12. System according to claim 6, the processing means being arranged to fit the measured enveloping spectra to an anticipated form and to control the generation of said intelligibility feedback signal in dependency of the fitting error.

13. System according to claim 1, the processing means being arranged to control the generation of said intelligibility feedback signal in dependency of the signal level output by the first or second microphone.

Description:

Title: System for giving intelligibility feedback to a speaker

Field

The invention concerns a system for the improvement of the intelligibility of speakers addressing a target audience.

Background Speaking intelligibly in public is an art. Although every public speaking course devotes some attention to this aspect ("please think about the back row"), various reasons can be given for why a speaker may be poorly intelligible. In part this will have to do with the speaker himself (speech style, speaking speed, volume), but on the other hand it may have to do with the room (e.g. ventilation or traffic noise etc.) and the quality of the speaking facility. Everyone knows examples of lectures or speeches where the speaker was totally unintelligible to half of his audience.

Summary

One aim of the invention is to provide a system for giving intelligibility feedback to a speaker, speaking for a —real or imaginary (e.g. in a test or preparation situation) - audience, comprising an (at least) first microphone at the speaker's location and an (at least) second microphone at the audience's location, said first and second microphone being connected to processing means which are arranged to compute in real-time or nearly real-time, a speech transmission index value based on the (at least) first microphone's signal and the (at least) second microphone's signal and to convey an intelligibility feedback signal to the speaker when the speech transmission index value lies within a certain range or an intelligibility feedback signal when said speech transmission index value lies outside a certain range.

Said intelligibility feedback signal may be in the form of e.g. a green light, visible for the speaker concerned, when the intelligibility value lies within a range which corresponds to a good intelligibility, or e.g. a (for instance blinking) red light when the intelligibility value lies outside that range, corresponding to a insufficient intelligibility. When the speaker sees that the light is green (s)he knows that (s)he is clearly understood. If the light turns red, then (s)he has to talk more clearly,

louder, slower or better into the microphone. Such a "speech intelligibility light" (although the intelligibility feedback signal may be output in a different form then a green/red light), for example, can be placed in the rear of the auditorium or even in various places spread throughout the hall.
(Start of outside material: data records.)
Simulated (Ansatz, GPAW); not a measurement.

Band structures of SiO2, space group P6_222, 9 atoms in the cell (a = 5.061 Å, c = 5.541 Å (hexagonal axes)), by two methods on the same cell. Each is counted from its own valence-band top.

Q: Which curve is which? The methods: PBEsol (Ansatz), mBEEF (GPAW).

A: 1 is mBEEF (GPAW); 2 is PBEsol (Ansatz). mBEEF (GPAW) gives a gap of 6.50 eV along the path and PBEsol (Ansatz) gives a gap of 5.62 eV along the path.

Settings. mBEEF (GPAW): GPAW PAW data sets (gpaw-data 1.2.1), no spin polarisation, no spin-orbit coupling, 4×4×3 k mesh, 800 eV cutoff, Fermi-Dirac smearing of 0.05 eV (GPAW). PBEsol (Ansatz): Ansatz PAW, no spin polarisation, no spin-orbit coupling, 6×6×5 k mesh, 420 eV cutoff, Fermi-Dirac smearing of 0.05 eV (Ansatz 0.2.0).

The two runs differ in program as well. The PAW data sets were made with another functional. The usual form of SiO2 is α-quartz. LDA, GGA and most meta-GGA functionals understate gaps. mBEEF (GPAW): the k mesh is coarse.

The algorithm which may be used by the processing means - arranged to compute a (near) real-time intelligibility value based on the signals of the first and second microphones - may be based on the so-called Speech Transmission Index (STI), varying from 0 (completely unintelligible) to 1 (perfect intelligibility), which gives a speech transmission quality value. In STI testing, speech may be modelled by a test signal with speech-like characteristics. According to the STI concept speech can be described as a fundamental waveform that is modulated by low-frequency signals. STI employs a complex amplitude modulation scheme to generate its test signal. At the receiving end of the transmission path, the depth of modulation of the received signal is compared with that of the test signal in a number of frequency bands. Reductions in the modulation depth are associated with loss of intelligibility .

Derived from the STI method are the Rapid Speech Transmission Index (RASTI) and the Speech Intelligibility Index (SII).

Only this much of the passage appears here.